On the side of continuing massive tax subsidies to crony capitalist investors in wind farms are President Barack Obama, nearly all Democratic members of Congress, and a sizable number of Republican members from States that have enacted renewable portfolio standards for electric utilities.

The opponents of renewing the wind production tax credit include Republican presidential nominee Mitt Romney, Speaker of the House John Boehner (R-Ohio), and the leadership (but not all the members) of the conservative House Republican Study Committee.

The Senate Finance Committee voted 9 to 15 in early August against an amendment that would reduce by 20% the 2.2 cents per kilowatt hour subsidy that wind farms currently receive for ten years.  The Senate’s business tax extenders bill would renew (and actually expand and make more generous) the current credit for one year until 31st December 2013.  The CBO estimated that the cost of the extension would be approximately $12 billion over ten years.

It is unlikely that the business tax extenders bill or any other bill that includes extending the wind production tax credit will see any floor action in either the House or Senate before the election.  On the other hand, it is almost certain that there will be a big push in a lame duck session in November.

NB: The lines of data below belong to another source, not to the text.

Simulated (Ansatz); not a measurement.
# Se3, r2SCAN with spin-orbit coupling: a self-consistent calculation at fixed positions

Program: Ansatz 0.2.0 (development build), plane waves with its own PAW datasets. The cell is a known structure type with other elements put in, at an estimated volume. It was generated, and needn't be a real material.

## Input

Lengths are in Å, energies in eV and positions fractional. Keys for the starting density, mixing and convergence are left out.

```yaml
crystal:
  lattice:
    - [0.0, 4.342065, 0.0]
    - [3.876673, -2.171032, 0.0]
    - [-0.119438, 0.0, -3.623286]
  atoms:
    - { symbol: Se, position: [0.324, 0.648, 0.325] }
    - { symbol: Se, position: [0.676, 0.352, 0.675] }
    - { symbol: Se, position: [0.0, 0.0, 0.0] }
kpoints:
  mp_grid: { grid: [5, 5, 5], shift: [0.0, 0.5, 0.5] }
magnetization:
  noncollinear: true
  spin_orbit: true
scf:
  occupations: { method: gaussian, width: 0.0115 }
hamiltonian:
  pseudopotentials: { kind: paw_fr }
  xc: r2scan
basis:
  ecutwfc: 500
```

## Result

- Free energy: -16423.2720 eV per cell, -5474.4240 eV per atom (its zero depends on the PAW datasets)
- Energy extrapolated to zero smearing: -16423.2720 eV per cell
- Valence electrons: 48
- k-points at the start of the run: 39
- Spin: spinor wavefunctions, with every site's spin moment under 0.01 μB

Supporters of a carbon tax were very visible in Washington this week.  Ben Geman of the Hill newspaper reported that former Representative Bob Inglis (R-SC) has launched an “Energy and Enterprise Initiative” to promote global warming alarmism and a carbon tax among political conservatives.  His operations are being sponsored by George Mason University, a Virginia state university in Fairfax, an outer suburb of Washington, DC.

Inglis has taken on an odd project.  He was defeated for re-election in 2010 in the Republican primary by a Tea Party-backed candidate, Trey Gowdy.  One of the main issues that contributed to Gowdy’s 71 to 29% margin of victory was Inglis’s continual attacks on fellow House Republicans for not getting on board the global warming bandwagon.  Inglis was never a conservative while serving as a Republican Member of the House and has no credibility within the conservative movement.

The American Enterprise Institute, on the other hand, has earned a lot of credibility over many decades within the conservative movement for its principled and intellectual defense of free enterprise and business.  Thus it came as a surprise when Greenwire reported on 11th July that AEI was that day hosting the fifth meeting of a group plotting to enact a carbon tax.

I was sent a copy of the group’s agenda the same morning that Greenwire reporter Jean Chemnick was sent a copy.  The one-page agenda is headlined “Price Carbon Campaign / Lame Duck Initiative: A Carbon Pollution Tax in Fiscal and Tax Reform.”  The 12:45-6:00 meeting included presentations and discussions on “Congressional Republicans, Romney, and Business Leaders: Detoxifying climate policy for conservatives,” “Framing and selling a carbon pollution tax,” and “Building bipartisan support and navigating Ways and Means.”  The full agenda was attached to an article by Sean Higgins for the Washington Examiner.

A list of attendees at the AEI meeting has not been released, but the discussants include leading environmental and leftwing political operatives.  For example, Alden Meyer, strategy and policy director of the Union of Concerned Scientists (a far-left pressure group) who previously served as executive director of the League of Conservation Voters; Kevin Curtis, program director of Al Gore’s Climate Reality Project; and Tom Downey, prominent DC lobbyist, former Member of the House (D-NY), and since 2007 husband of Carol Browner, who served as EPA administrator for eight years in the Clinton Administration and for two years as President Obama’s White House global warming and energy czar.

AEI’s participant in this ongoing effort to enact a carbon tax is Dr. Kevin Hassett, director of economic studies at AEI.  An indication that his position is not popular at AEI was provided by Dr. Kenneth Green, an environmental scientist at AEI who specializes in climate policy and energy issues.  Energy Wire (a sister publication of Greenwire) published an article on 13th July on another senior establishment Republican coming forward to support a carbon tax—George Shultz, secretary of State in the Reagan Administration.  Here are Green’s comments to Energy Wire:

“There seems to be an eruption of conservatives—very moderate-seeming conservatives, non-tea party, old country club-style conservatives—who are suddenly enamored of carbon tax,” said Kenneth Green, a resident scholar at the American Enterprise Institute.

“I think this is mostly vanity and egotism on the part of these people who are coming forward, to try and reassert the Republican establishment over the tea party revolution,” he added.